As usual in these cases, the report of the murder allows the victims to have a racial identifier ("Sikh family") but the alleged killer (truck driver Gurpreet Singh) has non—even though it’s one of those cases where the accused is charged with wiping out his family, so they’re all members of the same group:
West Chester police have made an arrest in connection to the April shooting that killed four members of a Sikh family.
Gurpreet Singh, 37, is charged with four counts of aggravated murder in the killing of four members of his family.
You see how this works: the writer could have said, just as easily, that a Sikh was charged with killing four members of a West Chester family, but that never happens.
Shalinder Kaur, 39, her parents, Hakiakat Singh Panag, 59, and Parmjit Kaur, 62, and her sister Amarjit Kaur, 58, were found dead with food burning on the stove.
It was Gurpreet Singh, Shalinder Kaur's husband, who found the bodies and made a frantic 911 call, often leaving his phone to beg for help from his neighbors.

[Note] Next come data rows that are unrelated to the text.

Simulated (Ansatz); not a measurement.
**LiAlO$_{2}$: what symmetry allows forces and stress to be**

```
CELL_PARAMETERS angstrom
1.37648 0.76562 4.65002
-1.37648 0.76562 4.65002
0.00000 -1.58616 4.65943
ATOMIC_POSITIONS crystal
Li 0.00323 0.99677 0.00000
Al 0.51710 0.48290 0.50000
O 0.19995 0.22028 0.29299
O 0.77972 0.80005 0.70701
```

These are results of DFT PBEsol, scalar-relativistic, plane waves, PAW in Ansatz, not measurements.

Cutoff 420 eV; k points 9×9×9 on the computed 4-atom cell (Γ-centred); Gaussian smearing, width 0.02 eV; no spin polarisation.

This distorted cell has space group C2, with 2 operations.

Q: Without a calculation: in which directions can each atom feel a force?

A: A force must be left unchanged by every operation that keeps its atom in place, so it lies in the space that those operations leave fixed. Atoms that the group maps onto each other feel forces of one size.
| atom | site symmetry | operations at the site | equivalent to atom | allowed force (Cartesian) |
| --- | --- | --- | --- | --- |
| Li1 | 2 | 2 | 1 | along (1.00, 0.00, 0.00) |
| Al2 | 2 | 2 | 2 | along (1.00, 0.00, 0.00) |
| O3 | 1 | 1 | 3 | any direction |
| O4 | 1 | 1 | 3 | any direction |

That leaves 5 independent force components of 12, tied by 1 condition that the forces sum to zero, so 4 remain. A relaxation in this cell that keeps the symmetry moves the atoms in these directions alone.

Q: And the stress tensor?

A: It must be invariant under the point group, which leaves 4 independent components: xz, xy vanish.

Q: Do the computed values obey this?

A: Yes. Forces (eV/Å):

'Heinous crime': West Chester police arrest husband of victim in quadruple homicide, by Max Londberg, Cam Knight and Sonia Chopra, Cincinnati.com July 2, 2019
As is also frequently the case, the accused husband said some other person or persons unknown had done it, so there was the suspicion that it might be a “hate crime”, but local police, who tend to be more level-headed in cases like this than the media, said it wasn’t.
The incident drew international attention. One of the victims was an Indian national, and the other three were of Indian origin.
Until the arrest on Tuesday, West Chester authorities were tight-lipped about the investigation. Two days after the killings, a dive team with the Ohio Bureau of Criminal Investigation recovered a gun from a pond near the scene of the crime.
Within days of the slayings, authorities said no evidence suggested that the killings were hate crimes.
They’re not “hate crimes” because the alleged killer was the same race as the victims. If he’d been white, that would have been a big story. When six Sikhs were killed by a white guy (clearly described as such by the media) it was national news, and Michelle Obama visited the victims.
If he’d been black, it would be a much smaller story. At the time, I pointed out that since Sikhs frequently run convenience stores, anti-Sikh violence tends to be committed by black youths.
In this case, since a Sikh did it, it is officially Not A Story.
“I hope the truth comes out and we get an answer to the question of why this happened or had to happen," said Satinder Bharaj, past president of the gurudwara, the temple where the family worshipped. “If it is him, (Gurpreet) it is in no reflection of the Sikh community but the work of one person and as such should not reflect negatively on the Sikh Community in Cincinnati or the US or all over." [Emphasis added.]
One of the family was a recent immigrant:
Ajaib Singh, who is the older brother of Amarjit Kaur and the younger brother of Parmjit Kaur and lives in Maryland thanked the West Chester police for the arrest.
“I am not surprised at Gurpreet’s arrest. I expected it," he said." We knew there were disputes in the family and we expected fist fights or a divorce but we never expected the whole family to be killed.".
He said he was close to Amarjit Kaur.
"I sponsored her. I went to pick her up in March from India," he said. "I feel so much grief. I still cannot believe she is gone. Her death lies heavy on my heart. It’s painful to see a family member do this to other family members.
That was a 58-year-old woman, who would still be alive if she hadn't moved to America. She had to be sponsored, because she was never going to earn any money in America, and she was only 7 years from retirement.
The Trump Administration wants to end these visas, which, if can be done, might save some lives.